The chart below shows GDP per capita purchasing power parity for a couple of major countries across the world; this indicator is widely considered to be the best indicator for the standard of living. It gets its importance from the fact that it is strongly linked to infant mortality and to life expectancy: in the long term, GDP growth will necessarily lead to lower mortality, and it is the only way to achieve this objective.

With the various buttons and by clicking the data lines, you can add other countries to the chart, change the period and get detailed information about the data sources. Please consider this as "work in progress". Especially the data before 1950 is sometimes quite controversial. The biggest problem when working on this chart was to integrate various data sources into one coherent line for each country. The reliability of the data will be improved progressively, but this requires extensive reading about each single country and detailed statistical analysis. If you have got any reference or data which could help to improve this chart, don't hesitate to send us an email (About us – Contact us) or simply post a comment below.

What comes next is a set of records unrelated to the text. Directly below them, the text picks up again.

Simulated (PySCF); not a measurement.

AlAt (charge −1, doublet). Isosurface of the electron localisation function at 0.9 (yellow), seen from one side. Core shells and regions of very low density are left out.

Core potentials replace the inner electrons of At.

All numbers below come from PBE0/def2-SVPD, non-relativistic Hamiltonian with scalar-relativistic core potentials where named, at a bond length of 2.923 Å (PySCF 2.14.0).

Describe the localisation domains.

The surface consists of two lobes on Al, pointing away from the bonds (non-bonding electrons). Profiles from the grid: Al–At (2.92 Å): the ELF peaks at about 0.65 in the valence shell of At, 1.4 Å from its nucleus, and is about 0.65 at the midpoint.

GDP data across the world, on a logarithmic scale
GDP data across the world, on a logarithmic scale.

The gross domestic product (GDP) measures the value of the whole wealth produced in a country in a given year. It is generally measured in the currency of the country. After dividing it through the population in order to get GDP per capita (GDP PC), it becomes an indicator of the standard of living.

Making figures comparable across countries requires the conversion to one single currency. However, if we use the official exchange rates for this conversion, for example in order to convert all the figures to US dollars (USD), this does not tell us much about the standard of living of the population. When travelling to foreign countries, we can easily see that the same amount of dollars, if converted to the local currency, has got a different "purchasing power" in each country.

The "international dollar" has been invented precisely in order to solve this problem. The basic idea is that in each country, the local equivalent of one "international dollar" is the amount in local currency with which you can buy the same quantity of products of daily necessity as what you can buy with one US dollar in the USA. This way of compensating for differences in purchasing power is called "purchasing power parity" (PPP).

One last conversion is necessary to make figures comparable across time. In general, international organizations like the World Bank and the IMF provide figures in "current international dollars", which means that figures for each year are calculated according to the purchasing power of one dollar of the same year in the USA. Because of inflation, the purchasing power of the US dollar declines over the years. The international organizations provide a "deflator" which allows us to convert the "current" international dollars into the corresponding value for other years. On this website, all the values have been converted to 2010 international dollars. Only after such a conversion, it makes sense to represent the data on a chart, because all the values are measured in the same unit, for each country and for each year.